Lastly, we then log the data we have collected to a file for later use. In this tutorial, I created a separate program using regl and worldview where i plot the camera poses with respect to the chessboard pattern

        yaml_out << YAML::BeginMap;
        yaml_out << YAML::Key << "img_name";
        yaml_out << YAML::Value << calib_image_path;
        yaml_out << YAML::Key << "rotation";
        
        pose.rotation_matrix.col(0).copyTo(mat_holder);
        yaml_out << YAML::Value << YAML::BeginSeq << mat_holder << YAML::EndSeq;
        yaml_out << YAML::Key << "translation";
        pose.translation_vec.col(0).copyTo(mat_holder);
        yaml_out << YAML::Value << YAML::BeginSeq << mat_holder << YAML::EndSeq;
        yaml_out << YAML::EndMap;

        counter++;
    }
    
    std::ofstream fout(".tmp/file.yaml");
    fout << yaml_out.c_str();
}

Print a pattern and attach it to a planar surface

For this tutorial, i'd be using a 2D planar pattern attached to a flat surface. Calib.io has a good pattern generator and OpenCV also has functions for drawing patterns either manually or using some built in ones such as the ChAruco pattern creator.

Capture many images of the pattern

Take a few images of the model plane under different orientations by moving either the plane or the camera; Later in this tutorial, there is a section where I list some factors to consider when taking these calibration images.

Sample data
Samples of photos taken by an uncalibrated camera

Detect the chessboard corners in the images

The next task is to detect the feature points in the images; Many of the functions that would be shown onwards are the implementations of the functions used earlier in the main program.

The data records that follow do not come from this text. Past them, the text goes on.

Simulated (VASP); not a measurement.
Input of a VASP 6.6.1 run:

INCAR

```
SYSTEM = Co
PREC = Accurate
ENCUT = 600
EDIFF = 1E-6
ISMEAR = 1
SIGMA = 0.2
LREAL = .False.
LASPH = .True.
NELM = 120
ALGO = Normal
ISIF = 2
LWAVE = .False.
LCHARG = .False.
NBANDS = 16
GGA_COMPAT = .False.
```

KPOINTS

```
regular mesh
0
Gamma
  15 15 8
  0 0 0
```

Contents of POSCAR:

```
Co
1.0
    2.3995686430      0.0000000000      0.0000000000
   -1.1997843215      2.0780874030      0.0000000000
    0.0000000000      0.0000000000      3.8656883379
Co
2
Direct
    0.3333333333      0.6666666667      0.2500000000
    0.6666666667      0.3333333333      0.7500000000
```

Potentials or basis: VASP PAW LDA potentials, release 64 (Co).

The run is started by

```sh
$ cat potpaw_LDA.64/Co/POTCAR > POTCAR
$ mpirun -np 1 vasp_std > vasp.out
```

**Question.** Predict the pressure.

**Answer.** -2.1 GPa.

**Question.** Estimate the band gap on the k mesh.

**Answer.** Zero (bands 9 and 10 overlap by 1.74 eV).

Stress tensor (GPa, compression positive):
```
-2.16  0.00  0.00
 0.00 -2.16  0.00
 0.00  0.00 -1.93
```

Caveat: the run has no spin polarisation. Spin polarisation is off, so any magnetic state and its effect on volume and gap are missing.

using detected_corners_t = std::tuple<
                std::vector<std::vector<cv::Point3f>>, //world corners
                std::vector<std::vector<cv::Point2f>> //detected corners
            >;

//detects chessboard corners in the given images
detected_corners_t detect_corners(std::vector<cv::Mat> images, cv::Size board_size, float square_size){
    std::vector<std::vector<cv::Point2f>> detected_corners;
    std::vector<std::vector<cv::Point3f>> corners;
    int flags = cv::CALIB_CB_ADAPTIVE_THRESH | cv::CALIB_CB_NORMALIZE_IMAGE;
    cv::TermCriteria term_criteria( cv::TermCriteria::EPS + cv::TermCriteria::COUNT, 30, 0.1);
    cv::Size image_size = images.front().size();

    for(auto const& image: images){
        std::vector<cv::Point2f> c_corners;
        cv::Mat img_clone = image.clone();
        cv::Mat gray_image;
        bool c_found = cv::findChessboardCorners(image, board_size, c_corners, flags);
        cv::cvtColor(image, gray_image, cv::COLOR_BGR2GRAY);
        cv::cornerSubPix(gray_image, c_corners, cv::Size(11,11), cv::Size(-1,-1), term_criteria);
        cv::drawChessboardCorners(img_clone, board_size, cv::Mat(c_corners), c_found);
        
        detected_corners.push_back( c_corners );
        corners.push_back( calculate_target_corners(board_size, square_size) );
    }

    return std::make_tuple(corners, detected_corners);
}
Detected chessboard corners
Detected chessboard corners

Estimate the camera parameters

To estimate the camera parameters, we would need to perform the following steps

  • Estimate the five intrinsic parameters and all the extrinsic parameters
  • Estimate the coefficients of the radial distortion
  • Refine all parameters, including lens distortion parameters by an iterative minimisation process.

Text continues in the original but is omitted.